Why Tufts?

Rabkwan Chaimattayompol, Art Education MAT student
Image of the top of a Tufts building with orange foliage in the frame

 

Moving on from undergrad is weird. One day, you’re balancing studio projects, late-night club meetings, and sitting in lecture halls, and the next, you’re walking across the stage wondering: Okay…What's next? What do I do with everything I’ve learned? And where do I even start?

Tufts didn’t let me stew in uncertainty for long. Every moment — even the ones I barely noticed at the time, like a casual conversation in a club — shaped how I make decisions about my future.

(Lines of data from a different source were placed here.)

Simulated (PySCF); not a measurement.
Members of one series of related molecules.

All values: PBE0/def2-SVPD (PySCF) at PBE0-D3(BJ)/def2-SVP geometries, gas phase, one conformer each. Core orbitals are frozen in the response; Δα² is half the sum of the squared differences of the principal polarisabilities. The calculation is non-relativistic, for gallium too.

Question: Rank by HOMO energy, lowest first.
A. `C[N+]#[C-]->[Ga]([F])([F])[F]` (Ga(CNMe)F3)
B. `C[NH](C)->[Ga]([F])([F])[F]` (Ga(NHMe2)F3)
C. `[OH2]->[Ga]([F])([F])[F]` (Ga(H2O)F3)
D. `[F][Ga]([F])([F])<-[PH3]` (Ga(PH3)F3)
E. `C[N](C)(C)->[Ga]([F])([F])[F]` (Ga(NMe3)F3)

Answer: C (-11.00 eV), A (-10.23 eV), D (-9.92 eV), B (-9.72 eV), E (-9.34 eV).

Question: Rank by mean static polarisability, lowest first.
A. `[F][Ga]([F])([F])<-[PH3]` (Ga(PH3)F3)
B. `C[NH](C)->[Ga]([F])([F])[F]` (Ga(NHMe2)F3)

Tufts taught me how to learn in all kinds of spaces, how to engage in real conversations, and—maybe most importantly (actually, definitely importantly, since the day I matriculated and the dean called it our north star)—what it means to be an active participant: in friendships, in classrooms, and in the community.

I’ll never forget my first art class at SMFA. My high school had barely scraped the surface when it came to art, so walking through those studio doors felt like stepping into a whole new world. Progressive Proof: Color, a printmaking course, made me look at color in a way I never had before. For the first time, I actually knew how to use a studio. To this day I still remember the air, thick with oil, rubber, and ink. The shiny rollers stretched across long tables as students rolled slabs of fuchsia, blacks, blues, and whites. Watching everyone work, I thought: This is what it means to be an SMFA Tufts student—driven, focused, and dedicated to pushing art forward as a community.

That first class was just the beginning. Now, as an MAT student in Art Education, I’m back in those same studios, still making and still learning. But this time, I’m teaching. I’m not only able to share what I know with students who are new to art, but also learn from their cultures and identities through the artmaking we do together. Teaching in the art room continues to remold my understanding of what I create and why, but also what others create and why.

One of the most meaningful parts of grad school so far has been my MFA assistantship on weekends, helping kids engage with art at the galleries. It’s a thrilling experience because of how completely different gallery-based teaching is from the usual classroom set up. Much like that first printmaking class I took, this MFA work has pushed me out of my comfort zone and reminded me to stay open to learning in unexpected ways. At the MFA, I get to take everything I learned in the studio like giving and receiving critiques, the basics of observational drawing and sculpture, and putting it into a space where kids can explore, experiment, and ask questions without the fear of judgement.

I chose Tufts for both undergrad and grad school because Tufts teaches you how to be part of something bigger than yourself. When you’re in those classrooms, you learn how to create fearlessly, contribute without waiting to be asked, and ask questions that matter. Someday, I hope to build a classroom that feels like Tufts: a place where learning is meaningful, where students can speak through their art, and where art can actually do something in the world. After all, if art doesn’t make us feel something, what’s the point?